Read more: 15 Whodunnits to Watch After Glass Onion: A Knives Out Mystery

What’s the set up? 

Wake Up Dead Man is centered around a Catholic parish in the fictional town of Chimney Rock in upstate New York called Our Lady of Perpetual Fortitude. That’s where our narrator Father Jud Duplenticy (Josh O’Connor) is sent after he punches a deacon at his previous posting. Our Lady of Perpetual Fortitude is run by the virulent and mischievous Monsignor Jefferson Wicks (Josh Brolin). (In his first confession to Jud, Wicks talks about his constant masturbating.) Wicks inherited the church from his grandfather, who shamed Jefferson’s mother calling her a “harlot whore.” Father Jud and Monsignor Wicks immediately clash: Jud sees faith as redemptive, having turned to it after causing the death of a fellow boxer in his youth, while Wicks uses shame in his preaching. Wicks also has a loyal group of followers, who hang on his every word. And then, of course, a murder happens on Good Friday, causing Benoit Blanc to enter the scene.

Who are the suspects? 

Naturally, there is once again an all-star cast of potential killers. O’Connor’s Jud and Brolin’s dueling priests are in the mix, but there are also a host of Wicks devotees. Glenn Close is immediately creepy as Martha, who has been a servant of Perpetual Fortitude since she was a young girl and now wears all black and does the church’s filing. She is adored by Samson, the loyal groundskeeper, played by Thomas Haden Church. Then there are Wicks’ groupies. Jeremy Renner is Nat Sharp, a doctor whose wife left him, and in whom Wicks encouraged a burgeoning misogyny. Kerry Washington is Vera Draven, a lawyer whose father was close with Wicks. Her father also burdened her with looking after his illegitimate son Cy (Daryl McCormack), a wannabe GOP star who will spout any rhetoric to get ahead. Andrew Scott is hilarious as Lee Ross, a once beloved sci-fi writer who moved to this remote corner to get away from the “liberal hivemind.” Finally, Cailee Spaeny plays a prodigious cellist wracked with chronic pain. She turns to Wick thinking he can grant her a miracle.

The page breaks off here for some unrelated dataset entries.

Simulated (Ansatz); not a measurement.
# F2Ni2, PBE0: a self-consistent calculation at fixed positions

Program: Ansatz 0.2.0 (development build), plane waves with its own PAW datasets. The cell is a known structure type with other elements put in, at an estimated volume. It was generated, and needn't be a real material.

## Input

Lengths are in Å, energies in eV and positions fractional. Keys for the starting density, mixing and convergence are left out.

How does Benoit Blanc figure in?

Blanc is called into town to solve the murder, but the film quickly becomes a two-hander between Craig and O’Connor. In fact, Blanc has a smaller part to play than he does in any of the previous installments. If anything, Wake Up Dead Man is O’Connor’s movie. Blanc largely stands on the sidelines as Father Jud drives the action. And it’s his moral journey with which Johnson’s script is preoccupied. He is a man who earnestly believes in his faith, yet has deeply recognizable struggles with anger and hatred. Whereas Wicks uses fear to manipulate, Jud recognizes how humans need belief as solace. Yes, Blanc helps solve the mystery, but the character you care about above all is Father Jud. 

What are its influences? 

During his introduction, Johnson explained that Wake Up Dead Man pays tribute to a hero of the mystery genre: Edgar Allan Poe. Later, in a post-screening Q&A, Johnson acknowledged his debt to the Father Brown mysteries by G. K. Chesterton. “I think it’s a really great kind of peanut butter and chocolate fit, the notions of human grace and fallibility and all of those things in the murder mystery genre,” he said. The movie itself also provides a syllabus of sorts. Blanc specifically acts out moments from John Dickson Carr’s The Hollow Man to illustrate the impossibility of the crime. That is on a parishioners’ book club reading list that also includes a number of titles by Agatha Christie, a frequent touchstone for these films. 

Why this swerve?

Wake Up Dead Man is a little less breezy than the other Knives Out films, drawing its audience into genuine meditations on why humans choose to dedicate themselves to religion. At the Q&A, Johnson said that at the London premiere of Glass Onion he and Craig started discussing how it would be fun to do something for their third collaboration “with this darker tone and something a little more grounded.” It’s an attempt to show the range of these films, though this is perhaps the last one for a while. Netflix bought only two sequels to Knives Out in its 2021 $450 million deal. In July, Johnson told Rolling Stone that he doesn’t have an idea for a fourth in his head, but “I would keep doing them as long as I can.”